JDK-8214245 : Case insensitive matching doesn't work correctly for some character classes
  • Type: Bug
  • Component: core-libs
  • Sub-Component: java.util.regex
  • Affected Version: 11,12
  • Priority: P4
  • Status: Resolved
  • Resolution: Fixed
  • Submitted: 2018-11-21
  • Updated: 2020-03-24
  • Resolved: 2020-03-18
The Version table provides details related to the release that this issue/RFE will be addressed.

Unresolved : Release in which this issue/RFE will be addressed.
Resolved: Release in which this issue/RFE has been resolved.
Fixed : Release in which this issue/RFE has been fixed. The release containing this fix may be available for download as an Early Access Release or a General Availability Release.

To download the current JDK release, click here.
JDK 15
15 b15Fixed
Related Reports
CSR :  
Sub Tasks
JDK-8239887 :  
Description
ADDITIONAL SYSTEM INFORMATION :
$ java -version
openjdk version "11.0.1" 2018-10-16
OpenJDK Runtime Environment 18.9 (build 11.0.1+13)
OpenJDK 64-Bit Server VM 18.9 (build 11.0.1+13, mixed mode)

A DESCRIPTION OF THE PROBLEM :
When using the CASE_INSENSITIVE flag, the matching behavior of the POSIX character classes and a literal character class with the same set differs.

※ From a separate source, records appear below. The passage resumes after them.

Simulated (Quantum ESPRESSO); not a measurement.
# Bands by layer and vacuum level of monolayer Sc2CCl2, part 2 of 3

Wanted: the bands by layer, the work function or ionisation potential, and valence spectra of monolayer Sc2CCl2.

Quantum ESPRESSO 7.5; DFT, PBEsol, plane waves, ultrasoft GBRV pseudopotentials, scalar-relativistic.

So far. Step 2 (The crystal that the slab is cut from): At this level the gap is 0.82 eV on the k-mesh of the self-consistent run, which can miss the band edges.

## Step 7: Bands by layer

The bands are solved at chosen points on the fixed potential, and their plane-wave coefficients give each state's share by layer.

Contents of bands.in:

STEPS TO FOLLOW TO REPRODUCE THE PROBLEM :
See test program.

EXPECTED VERSUS ACTUAL BEHAVIOR :
EXPECTED -
The pattern "[a-z]" should behave the same as "\\p{Lower}" which in the docs it says is US-ASCII only and the same as "[a-z]". 
ACTUAL -
When running with the CASE_INSENSITIVE flag, "[a-z]" will match an uppercase letter, but "\\p{Lower}" will not. 

---------- BEGIN SOURCE ----------
// $ javac Test.java
// $ java -ea Test
// Exception in thread "main" java.lang.AssertionError
//      at Test.main(Test.java:8) 
import java.util.regex.Pattern;

public class Test {
  public static void main(String[] args) {
    Pattern p1 = Pattern.compile("[a-z]", Pattern.CASE_INSENSITIVE);
    Pattern p2 = Pattern.compile("\\p{Lower}", Pattern.CASE_INSENSITIVE);
    assert(p1.matcher("A").find() == p2.matcher("A").find());
  }
}
---------- END SOURCE ----------

CUSTOMER SUBMITTED WORKAROUND :
Avoid using POSIX character classes.

FREQUENCY : always



Comments
URL: https://hg.openjdk.java.net/jdk/jdk/rev/5df90c29762d User: igerasim Date: 2020-03-18 08:04:55 +0000
18-03-2020

Here is what POSIX [1] states: """ 9.2 Regular Expression General Requirements ... When a standard utility or function that uses regular expressions specifies that pattern matching shall be performed without regard to the case (uppercase or lowercase) of either data or patterns, then when each character in the string is matched against the pattern, not only the character, but also its case counterpart (if any), shall be matched. """ [1] http://pubs.opengroup.org/onlinepubs/9699919799/basedefs/V1_chap09.html So it appears true that in the case-insensitive mode, not only the character itself has to be matched against the character-class, but also its upper/lower-case counterparts. Using \p{Lower} in the case-insensitive mode may seem strange, but it is still eligible.
28-11-2018

To reproduce the issue, run the attached test case. JDK 11.0.1 - Fail JDk 12-ea+21 - fail Output: Exception in thread "main" java.lang.AssertionError at JI9058202.main(JI9058202.java:8)
23-11-2018